Kimani, $6.50, ISBN 978-0-373-86311-2
Contemporary Romance, 2013
Tamara Wendell supervises the mentorship program at the Miller-Brown Home for Boys, playing her role in helping troubled lads become responsible adults by ensuring that they are placed in appropriate intern positions at companies and such. Her latest mission is to place ten lads in our hero Grant Benson’s computer game company. His human resource manager refuses to entertain Tamara’s proposal, but that doesn’t deter Tamara one bit. She’d approach the big man herself!
The synopsis at the back cover hilariously describes Grant as “the sexy tech bachelor with the mocha-latte eyes” with a “million-dollar smile and a fortune to match”. How can any woman not fall in love with this walking Starbucks? I have to say, I think they hired that same fellow who used to write those awfully florid back cover things for Dorchester before that publishing house caved in.

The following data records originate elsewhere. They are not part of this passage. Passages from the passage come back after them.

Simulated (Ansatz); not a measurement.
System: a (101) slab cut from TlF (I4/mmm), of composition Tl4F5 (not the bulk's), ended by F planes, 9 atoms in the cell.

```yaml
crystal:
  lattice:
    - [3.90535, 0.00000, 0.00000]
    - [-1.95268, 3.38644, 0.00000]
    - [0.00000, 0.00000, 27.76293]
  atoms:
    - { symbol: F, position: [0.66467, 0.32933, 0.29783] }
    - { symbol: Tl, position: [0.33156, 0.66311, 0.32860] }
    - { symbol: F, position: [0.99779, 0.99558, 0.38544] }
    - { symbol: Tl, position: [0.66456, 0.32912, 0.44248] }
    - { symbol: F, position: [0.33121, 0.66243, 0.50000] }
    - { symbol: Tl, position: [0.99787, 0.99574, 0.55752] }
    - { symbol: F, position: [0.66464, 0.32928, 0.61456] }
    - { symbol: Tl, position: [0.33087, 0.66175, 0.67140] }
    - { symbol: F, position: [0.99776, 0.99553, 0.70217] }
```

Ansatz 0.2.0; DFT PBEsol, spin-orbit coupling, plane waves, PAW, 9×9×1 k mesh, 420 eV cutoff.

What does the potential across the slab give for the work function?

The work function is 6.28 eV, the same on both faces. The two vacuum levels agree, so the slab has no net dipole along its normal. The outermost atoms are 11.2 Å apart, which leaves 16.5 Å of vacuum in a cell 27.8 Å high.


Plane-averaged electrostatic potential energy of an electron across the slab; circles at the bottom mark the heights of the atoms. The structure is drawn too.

Passionate Game is almost a great book. The same synopsis paints Grant as a bitter fellow who thinks all women are out to get his money after a bad relationship in the past, but he’s actually not that one-dimensional. He is far more sensible than I’d have expected, most of the time. It is only when the author needs a conflict that he goes out of his charming guy character and turns into a rampaging “All women are lying tramps!” Hulk-like creature.
Tamara is feisty, but for the most part, she’s feisty in a good way. She’s often capable, so she can back up her big talk. She’s dedicated to her job, she isn’t looking for a man but she’s also not against looking and hooking up when the right guy comes along, and she seems wonderfully normal most of the time. It is only when the author needs a conflict that she, like Grant, abruptly does something silly or out of character to trigger the conflict.
These conflicts are trivial, more like tempest in a teacup than bombs over the Middle-East, and they are also quickly resolved with unbelievable simplicity, so the author, I feel, is sabotaging her own story for no good reason. I do like that Grant’s ex, while not above scheming and such, isn’t too much of a cartoon psycho, but she doesn’t add anything to the story other than being the usual foil to demonstrate how amazing Tamara is. Some of the conflicts, especially the one within the last dozen pages, feel like padding than anything else, because the characters overcome them with ease a page or two later. These conflicts don’t advance the characters’ arc or growth in a significant or even engaging manner. They are just conflicts, for the sake of conflict.
All the clutter in this story is unfortunate, because the romance is pretty fun to read. The characters have good chemistry and an entertaining retort-and-banter rapport going on, and their interactions with sequel baits feel natural instead of being clumsily inserted advertisements for books past and future. Without the short and banal conflicts, the good aspects of this story would have come through more.
As I’ve said, Passionate Game is almost a great story.